EU sets tough targets for France to rein in deficit by 2017

BRUSSELS: The EU set France tough new targets for the coming years on Friday to ensure it gets its budget deficit back within Brussels rules, after giving Paris until 2017 to comply.

The European Commission is keeping up the pressure two days after it extended the deadline for France, the eurozone’s second biggest economy after Germany, to get back below the EU’s ceiling of 3.0 per cent of economic output.

Brussels said France must use the extra breathing room to reach a deficit of 4pc of annual economic output in 2015, 3.4pc in 2016 and 2.8pc in 2017.

The first two years are tougher than France’s own targets of 4.1pc in 2015 and 3.6pc in 2016.

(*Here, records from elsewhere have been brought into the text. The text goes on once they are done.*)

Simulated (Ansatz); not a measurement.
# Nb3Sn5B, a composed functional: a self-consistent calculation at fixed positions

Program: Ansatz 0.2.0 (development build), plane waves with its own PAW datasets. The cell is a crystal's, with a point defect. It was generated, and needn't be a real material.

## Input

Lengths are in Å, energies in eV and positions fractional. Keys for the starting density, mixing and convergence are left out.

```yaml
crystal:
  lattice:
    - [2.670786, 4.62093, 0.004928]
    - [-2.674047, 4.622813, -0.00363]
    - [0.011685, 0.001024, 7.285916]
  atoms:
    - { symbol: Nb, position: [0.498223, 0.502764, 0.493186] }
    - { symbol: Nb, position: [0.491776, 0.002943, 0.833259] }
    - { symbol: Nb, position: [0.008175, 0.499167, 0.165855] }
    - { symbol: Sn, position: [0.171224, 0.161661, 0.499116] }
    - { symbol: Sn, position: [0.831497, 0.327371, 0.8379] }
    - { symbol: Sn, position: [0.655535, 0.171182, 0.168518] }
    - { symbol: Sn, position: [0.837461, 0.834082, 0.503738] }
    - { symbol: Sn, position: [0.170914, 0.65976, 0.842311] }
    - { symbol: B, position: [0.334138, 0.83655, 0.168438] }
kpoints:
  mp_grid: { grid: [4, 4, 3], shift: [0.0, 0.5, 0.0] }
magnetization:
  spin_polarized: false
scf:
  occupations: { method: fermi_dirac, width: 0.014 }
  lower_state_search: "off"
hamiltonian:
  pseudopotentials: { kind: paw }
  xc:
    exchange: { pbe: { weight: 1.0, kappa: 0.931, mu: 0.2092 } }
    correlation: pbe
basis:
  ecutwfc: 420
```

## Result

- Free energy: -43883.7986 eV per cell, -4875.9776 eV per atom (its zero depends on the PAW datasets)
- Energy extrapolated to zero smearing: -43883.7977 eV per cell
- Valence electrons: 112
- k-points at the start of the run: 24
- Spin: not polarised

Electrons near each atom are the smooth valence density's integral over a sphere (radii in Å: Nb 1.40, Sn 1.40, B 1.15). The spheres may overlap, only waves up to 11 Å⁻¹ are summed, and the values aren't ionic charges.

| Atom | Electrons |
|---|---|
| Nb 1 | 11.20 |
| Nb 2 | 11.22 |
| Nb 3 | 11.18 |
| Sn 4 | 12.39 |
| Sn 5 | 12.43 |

French Finance Minister Michel Sapin, speaking during a visit to Slovenia, said the country would be able to meet what he described as “demanding” but realistic targets.

The EU had disappointed fiscal hardliners when it said Wednesday that France would escape possible fines for now and get two more years to get its house in order, while Italy and Belgium were let off the hook completely.

But to reach the EU’s new benchmarks France will have to find additional savings in an economy growing very slowly, putting the government on the spot as it tries to boost growth through increased public spending.

For 2015, the Commission, the EU’s executive arm, estimated the savings required at 0.5pc of GDP, up from the current 0.3pc — that means additional savings worth at least 4.0 billion euros ($4.5bn).

But for 2016, Paris must find an even tougher 0.8pc and then 0.9pc in 2017, the Commission said in a series of recommendations following Wednesday’s deadline extension.